Iranian First Vice-President Es'haq Jahangiri rejected the possibility of reducing Iran's oil exports to “zero” by November, noting that this is a baseless claim by Washington.
"The claim by the US that it can reduce the exports of oil from Iran to zero is baseless and inconsiderate,” Jahangiri said on September 10.
He added, however, that there is a possibility of a reduction in the exports and this can affect the country’s fiscal budget.
The senior official called for the continuation of the resistance economy policies to circumvent new US sanctions.
Iran reached a deal with originally six world powers in 2015, agreeing to curb its nuclear program in return for mainly the lifting of restrictions on its oil sales.
The administration of US President Donald Trump — which took office two years after the deal was struck — unilaterally withdrew the US from the agreement on May 8.
Iran has remained in the deal but has stressed that for it to continue to stay in the agreement, the remaining parties have to offset any adverse effects of the US withdrawal and guarantee that Iran will continue to collect the economic benefits that it is contractually entitled to.
Europe, Russia and China are now working with Iran to map out a potential course without the US.
The American withdrawal has entailed not only the re-imposition of unilateral US sanctions on Iran but also the so-called secondary sanctions on third countries that would continue to do business with the Islamic Republic.
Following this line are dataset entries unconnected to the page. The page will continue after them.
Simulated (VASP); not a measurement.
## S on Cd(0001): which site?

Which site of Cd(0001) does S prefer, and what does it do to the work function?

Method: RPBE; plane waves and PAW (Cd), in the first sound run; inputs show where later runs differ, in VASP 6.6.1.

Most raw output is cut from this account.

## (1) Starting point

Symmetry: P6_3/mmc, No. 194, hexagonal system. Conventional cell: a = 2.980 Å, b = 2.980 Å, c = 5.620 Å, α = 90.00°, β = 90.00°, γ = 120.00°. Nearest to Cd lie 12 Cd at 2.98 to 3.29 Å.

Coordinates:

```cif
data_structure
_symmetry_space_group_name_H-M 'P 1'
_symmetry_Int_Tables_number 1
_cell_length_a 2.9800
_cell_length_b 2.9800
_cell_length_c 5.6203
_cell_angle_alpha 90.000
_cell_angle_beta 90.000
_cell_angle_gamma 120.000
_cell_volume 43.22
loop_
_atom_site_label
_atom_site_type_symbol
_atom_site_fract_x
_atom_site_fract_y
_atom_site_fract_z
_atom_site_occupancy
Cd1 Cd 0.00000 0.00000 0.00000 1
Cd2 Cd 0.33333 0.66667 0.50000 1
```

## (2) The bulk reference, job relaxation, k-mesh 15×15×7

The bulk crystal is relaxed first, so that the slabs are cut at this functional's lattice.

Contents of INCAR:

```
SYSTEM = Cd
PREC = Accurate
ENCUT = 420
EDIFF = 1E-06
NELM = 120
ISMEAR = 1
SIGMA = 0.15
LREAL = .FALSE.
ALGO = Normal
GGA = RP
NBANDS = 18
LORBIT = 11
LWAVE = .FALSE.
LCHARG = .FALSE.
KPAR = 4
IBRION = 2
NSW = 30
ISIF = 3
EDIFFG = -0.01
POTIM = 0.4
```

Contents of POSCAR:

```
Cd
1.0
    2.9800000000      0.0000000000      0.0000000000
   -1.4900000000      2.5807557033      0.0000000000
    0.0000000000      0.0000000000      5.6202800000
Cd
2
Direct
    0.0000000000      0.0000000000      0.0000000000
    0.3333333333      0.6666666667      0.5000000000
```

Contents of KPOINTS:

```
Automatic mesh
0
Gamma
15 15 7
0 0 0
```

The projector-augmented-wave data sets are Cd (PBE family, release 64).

A first round of American sanctions — targeting Iranian access to the US dollar, metals trading, coal, industrial software, and auto sector — took effect on August 6. A second round, forthcoming on November 4, will be targeting Iran’s oil sales and its Central Bank.
The White House has said that it seeks to bring Iran’s oil sales supposedly down to “zero.” It has since been pressuring Iran’s crude clients to halt their purchases from the Islamic Republic.